Horizontal vs Vertical scaling
- Vertical: enhance a specific node - increase node's computer power (eg. increase memory)
- Horizontal: increase number of servers - more units that process
Vertical generally easier, but limited
Load Balancing
- helps system distribute load evenly so that one server does not crash and take all down
- done by building a network of cloned servers that have same code and access to DB
Database denormalization and noSQL
- joins can get costly in a relational db - very slow as syste grows bigger
- denormalization: using tables that are already joint
- (eg. sqlTable for task and project: instead of joining, create joint table - space costly but speed efficient)
- noSQL does not support joins but scales better
- It scales better since it does not provide all functionality that sql provides
- eg. noSQL cannot lock tables for atomic operations, cannot enforce reference integrity, transactions, etc.
- Lower functionalityin noSQL allows for simpler data that can be easily partitioned
Database partitioning (Sharding)
- split data onto different machines but know which machine has what data
- smaller DB has faster return time
- Typically uses a distributed hash table (DHT) (optimized hash table).
- special key technique that allows for continuous joining, leaving and falling)
Vertical Partitioning (row splitting)
- Partition based on features(columns)
- If you build a social network, have one partition for profile tables, message tables, etc.
- problem: if table gets very large, need to repartition with different partitioning scheme
- Frequently used columns sit on a different DBs from infrequently used columns.
Key-based (Hash-based) partitions
- take a key in the table
- take number of servers, say n
- hash the key value to get data from specific server
- Problem: increase in server => redistribution of data (costy)
Directory based partitioning
- A lookup table keeps track of which data is stored in which shard is maintained in the cluster
- makes it easy to find additional servers
- Problem 1: lookup table is single point of failure
- Problem 2: constant access of table hits performance
Cache
- in-memory caches provide very rapid results
- simple key value pairing that sits between application layer and data store
- can cache:
- can cache query to result
- can cache objects that might be required
- eg. Cached web pages, Cached links, etc.
Processing operations asynchronously and queueing
- Some processes can run really slow, these must be done async (don't want user to wait)

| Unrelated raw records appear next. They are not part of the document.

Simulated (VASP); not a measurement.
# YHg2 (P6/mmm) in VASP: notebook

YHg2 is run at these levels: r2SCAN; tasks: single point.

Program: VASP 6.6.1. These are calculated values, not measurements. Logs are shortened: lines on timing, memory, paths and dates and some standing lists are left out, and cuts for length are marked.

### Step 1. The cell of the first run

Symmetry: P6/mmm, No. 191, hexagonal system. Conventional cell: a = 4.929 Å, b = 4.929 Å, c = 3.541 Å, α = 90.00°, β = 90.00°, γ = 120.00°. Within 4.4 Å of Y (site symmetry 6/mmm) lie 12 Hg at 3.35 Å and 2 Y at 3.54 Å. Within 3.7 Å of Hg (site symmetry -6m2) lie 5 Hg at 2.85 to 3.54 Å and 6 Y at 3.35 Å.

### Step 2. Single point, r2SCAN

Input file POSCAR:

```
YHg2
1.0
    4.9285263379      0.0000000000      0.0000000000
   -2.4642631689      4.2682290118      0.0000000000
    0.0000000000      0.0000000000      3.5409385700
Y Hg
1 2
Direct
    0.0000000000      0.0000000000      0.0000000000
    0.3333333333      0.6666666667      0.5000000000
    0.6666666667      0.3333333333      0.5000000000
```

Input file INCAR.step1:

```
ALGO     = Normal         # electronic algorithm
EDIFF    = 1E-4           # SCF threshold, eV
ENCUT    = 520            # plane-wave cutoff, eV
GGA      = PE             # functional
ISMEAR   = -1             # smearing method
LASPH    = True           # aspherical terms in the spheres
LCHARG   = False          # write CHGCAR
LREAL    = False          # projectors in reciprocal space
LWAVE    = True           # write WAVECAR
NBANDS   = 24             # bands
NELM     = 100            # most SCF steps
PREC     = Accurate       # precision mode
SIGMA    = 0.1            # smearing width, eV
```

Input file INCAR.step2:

- Async essentially means that process happens later/in background and not on main thread
- Eg. Dealing with Stale cache data
- say you cache comments that are to be displayed on a page
- someone else has already commented and so your cache is stale
- you could re-query your cache and then display data, but this is bad UX
- instead, show current data and async re-query cache
- when data is back, can update
Read heavy vs Write heavy
- write heavy: queue up writes
- write-back caches can be used instead of write-through logic
- read heavy: cache reads
Networking
Bandwidth
- Max data transferred per unit time
- bits/second
Throughput
- Actual data transferred per unit time
- bits/second
Latency
- Time taken for data to get from sender to receiver
Example
- Say got converoy belt from A to B
- fatter belt => more bandwith & throughput
- shorter distance => lesser latency (good)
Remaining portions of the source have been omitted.